Use inline & -inlinehint-threshold in auto-diff benchmarks
- This results in the same performance as the original solution of
increasing -inline-threshold, but this approach is more viable to
incorporate in a large code base as its effects are more targeted.
Change-Id: Id798dbca7d3050de0ea847a5ecc69484ac78a2cf
diff --git a/include/ceres/internal/autodiff.h b/include/ceres/internal/autodiff.h
index 3505c85..0603321 100644
--- a/include/ceres/internal/autodiff.h
+++ b/include/ceres/internal/autodiff.h
@@ -184,7 +184,7 @@
template <int j, int N, int Offset, typename T, typename JetT>
struct Make1stOrderPerturbation {
public:
- static void Apply(const T* src, JetT* dst) {
+ inline static void Apply(const T* src, JetT* dst) {
if (j == 0) {
DCHECK(src);
DCHECK(dst);
@@ -217,7 +217,7 @@
ParameterIdx,
Offset> {
template <typename T, typename JetT>
- static void Apply(T const* const* parameters, JetT* x) {
+ inline static void Apply(T const* const* parameters, JetT* x) {
Make1stOrderPerturbation<0, N, Offset, T, JetT>::Apply(
parameters[ParameterIdx], x + Offset);
Make1stOrderPerturbations<integer_sequence<int, Ns...>,
@@ -280,7 +280,7 @@
ParameterIdx,
Offset> {
template <typename JetT, typename T>
- static void Apply(int num_outputs, JetT* output, T** jacobians) {
+ inline static void Apply(int num_outputs, JetT* output, T** jacobians) {
if (jacobians[ParameterIdx]) {
Take1stOrderPart<Offset, N>(num_outputs, output, jacobians[ParameterIdx]);
}
diff --git a/internal/ceres/autodiff_benchmarks/CMakeLists.txt b/internal/ceres/autodiff_benchmarks/CMakeLists.txt
index 06b3cf6..610ebc3 100644
--- a/internal/ceres/autodiff_benchmarks/CMakeLists.txt
+++ b/internal/ceres/autodiff_benchmarks/CMakeLists.txt
@@ -1,6 +1,9 @@
# TODO: Add support for other compilers
if(CMAKE_CXX_COMPILER_ID MATCHES "Clang")

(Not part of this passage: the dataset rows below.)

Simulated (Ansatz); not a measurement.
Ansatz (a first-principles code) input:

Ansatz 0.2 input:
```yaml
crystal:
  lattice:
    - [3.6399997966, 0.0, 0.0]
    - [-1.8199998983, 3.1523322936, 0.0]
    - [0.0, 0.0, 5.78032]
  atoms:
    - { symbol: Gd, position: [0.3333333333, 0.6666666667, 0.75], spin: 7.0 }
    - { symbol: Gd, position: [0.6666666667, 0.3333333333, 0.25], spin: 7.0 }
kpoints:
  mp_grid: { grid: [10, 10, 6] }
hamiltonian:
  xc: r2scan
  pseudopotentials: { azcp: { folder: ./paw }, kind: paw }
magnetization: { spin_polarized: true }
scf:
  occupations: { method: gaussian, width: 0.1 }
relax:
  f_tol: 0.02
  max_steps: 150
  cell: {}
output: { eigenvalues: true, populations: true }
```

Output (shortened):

- list(APPEND CERES_BENCHMARK_FLAGS "-mllvm" "-inline-threshold=1000000")
+ # Increase the inlining threshold only for those functions marked with an
+ # inline hint. This is typically far more realistic to significantly increase
+ # in a large code-base than -inline-threshold as that has a larger scope.
+ list(APPEND CERES_BENCHMARK_FLAGS "-mllvm" "-inlinehint-threshold=1000000")
endif()
add_executable(autodiff_benchmarks autodiff_benchmarks.cc)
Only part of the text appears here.